Day 3 of the Cotswold Way began in Dursley, earlier than Day 1 & 2 as the forecast was for even warmer weather and for once the reports were correct! I had chosen to run with Donnie again, as I knew the mileage was going to be quite high until the changeover point and he is the youngest and fittest of my dogs.
The first 3 miles out of Dursley were steep uphills, followed by even steeper downhills, then uphill again, the hills being a recurring theme over the 3 days so far. After a relatively slow start due to the humidity and the difficulty of the ascents, we started to move a little bit quicker along the top of the ridge. We enjoyed a bit of sight seeing too, with plenty of local, ancient monuments including the Nympsfield Long Barrow.

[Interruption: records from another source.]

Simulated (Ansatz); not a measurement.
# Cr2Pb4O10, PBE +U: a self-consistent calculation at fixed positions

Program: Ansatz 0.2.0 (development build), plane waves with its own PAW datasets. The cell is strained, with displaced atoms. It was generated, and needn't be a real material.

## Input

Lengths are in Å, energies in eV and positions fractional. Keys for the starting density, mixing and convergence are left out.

Lots of the section following this was along the side of the hill, shaded under trees and there were bluebells everywhere, making the next few miles very pleasant. We made our way down into Stonehouse and crossed over the A419 and back up the other side of the valley through fields to take us to Standish Wood. It was at this point it really started to warm up and luckily there were some natural water points and troughs on the route for the dogs to cool off in.
The trails along through Standish Wood were absolutely stunning, relatively flat and again filled with bluebells. We made our way through the woods and then out into the fields to see more monuments, this time the Haresfield Beacon. I was getting really warm and we were stopping regularly, every mile or so, to keep checking the dogs were ok. Needless to say they coped far better than us humans did, never once showing the signs of being too warm. The regular stops did slow us down a fair bit though and so it was a welcome sight when we saw the stone marker which told us we had completed 55 miles of the whole route so far and 47 miles left to Chipping Camden, the finish point.
Once we got through Painswick, we had a dog swap and I paired up with Judo for the next leg of our journey. We had completed 17 miles in getting to the other side of Painswick and had another 10 to go but it had cooled down considerably, so we set off again intending to get some more running done. The wooded section we travelled along was again set in the side of the hill and afforded us some natural shelter from the sun, until we came out at the top of Coopers Hill, well known locally for the cheese rolling competition held there annually.
The last part of the journey was again down wooded trails set into the hill, until we reached the viewing point by Birdlip and we had to cross a very tricky section of main road from the Air Balloon pub across the A417 to Crickley Hill Country Park. The sun was out in full force and it was lucky we were nearing the end of the days miles so the dogs didn’t have far to go once we got into the park. We climbed the last mile to the top of Crickley Hill and posed for a quick photo to mark the end of a gruelling 27 mile day of canicrossing.